IT security company Gemalto says governments need to regulate to boost the level of security in IoT devices. The call comes in the wake of a survey undertaken by Gemalto that, it said, revealed the widespread support for government intervention.
“This is the right time for intervention,” Gemalto said in a statement. “If governments can set regulations then faith can be restored and built into the security of the IoT ecosystem. After all, which other revolutionary technologies are left unregulated?”
Gemalto commissioned Vanson Bourne to survey 1,050 IT and business decision makers and 10,500 consumers across more than a dozen countries, including Australia: 96 percent of these businesses and 90 percent of the consumers said there should be IoT security regulation.
Sixty-one percent of businesses said IoT regulations should specify who is responsible for securing IoT data at each stage of its journey. Also 79 percent of IT decision makers and 72 percent of consumers said government intervention was important to IoT security.
“On the whole, guidelines and regulations would be welcomed into the IoT ecosystem,” Gemalto said. “If consumer confidence in IoT security can be improved through regulations, then this will continue to drive IoT adoption and offer a huge opportunity to organisations.”

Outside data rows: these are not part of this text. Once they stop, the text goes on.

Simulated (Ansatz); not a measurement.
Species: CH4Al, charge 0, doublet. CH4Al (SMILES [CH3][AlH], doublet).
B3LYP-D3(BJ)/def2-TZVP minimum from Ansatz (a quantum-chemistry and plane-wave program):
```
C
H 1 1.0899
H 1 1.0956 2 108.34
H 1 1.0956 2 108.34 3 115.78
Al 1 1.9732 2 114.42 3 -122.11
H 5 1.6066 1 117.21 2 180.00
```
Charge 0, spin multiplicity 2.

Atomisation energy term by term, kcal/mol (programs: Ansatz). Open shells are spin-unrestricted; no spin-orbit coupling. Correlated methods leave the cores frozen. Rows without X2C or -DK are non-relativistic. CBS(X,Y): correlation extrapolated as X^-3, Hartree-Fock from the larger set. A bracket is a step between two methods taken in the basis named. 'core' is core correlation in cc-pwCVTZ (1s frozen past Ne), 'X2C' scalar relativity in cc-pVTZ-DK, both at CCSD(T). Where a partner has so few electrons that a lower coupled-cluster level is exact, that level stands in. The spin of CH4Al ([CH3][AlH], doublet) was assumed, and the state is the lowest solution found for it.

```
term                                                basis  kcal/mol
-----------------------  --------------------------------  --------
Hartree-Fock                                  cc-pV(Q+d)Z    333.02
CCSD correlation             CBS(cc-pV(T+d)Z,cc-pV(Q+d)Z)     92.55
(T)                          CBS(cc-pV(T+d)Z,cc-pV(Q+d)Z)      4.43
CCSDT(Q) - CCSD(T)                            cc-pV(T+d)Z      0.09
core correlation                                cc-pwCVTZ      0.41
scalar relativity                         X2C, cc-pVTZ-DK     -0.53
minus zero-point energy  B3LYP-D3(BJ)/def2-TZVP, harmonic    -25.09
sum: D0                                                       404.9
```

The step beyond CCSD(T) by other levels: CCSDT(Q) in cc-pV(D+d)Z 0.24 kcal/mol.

IoT Hub reported in August that, in the US, legislation is been proposed that would require IoT devices purchased by the US government to be secure, and that Australia’s IoT industry body, the IoT Alliance Australia (IoTAA) is looking to develop a scheme to indicate that IoT devices meet minimum security levels.
In mid-October Dan Tehan, the Minister Assisting the Prime Minister on Cyber Security, told Fairfax Media that the government was prepared to pass new laws cracking down on vulnerabilities in web-enabled devices if the industry did not come up with a suitable scheme, described as “a ‘cyber kangaroo’ logo giving a tick of approval or a star system similar to the health stars on some packaged food, and energy stars on electrical appliances.”
Also an IoT working group comprising Commonwealth officials, the Australian National University’s National Security College Amazon, Google and Microsoft has been working on the introduction of an IoT voluntary minimum standards and consumer rating system.
Commenting on these initiatives on the Lexology web site, Maddocks lawyer Rafael Perez said that until any such voluntary or mandatory regime was put in place there were a number of steps organisations should take:
- If your organisation supplies services through IoT devices, what steps have you put in place to ensure your customers, or members of the public, are sufficiently protected?
- If your organisation supplies IoT devices, are those devices suitably secure? Are you placing your users, and yourself, at legal risk?
- If your organisation is supplied services through IoT devices, or has IoT devices on its business premises, has a proper security and privacy risk assessment been conducted? What contractual rights do you have recourse to prevent, or mitigate loss from, a data breach?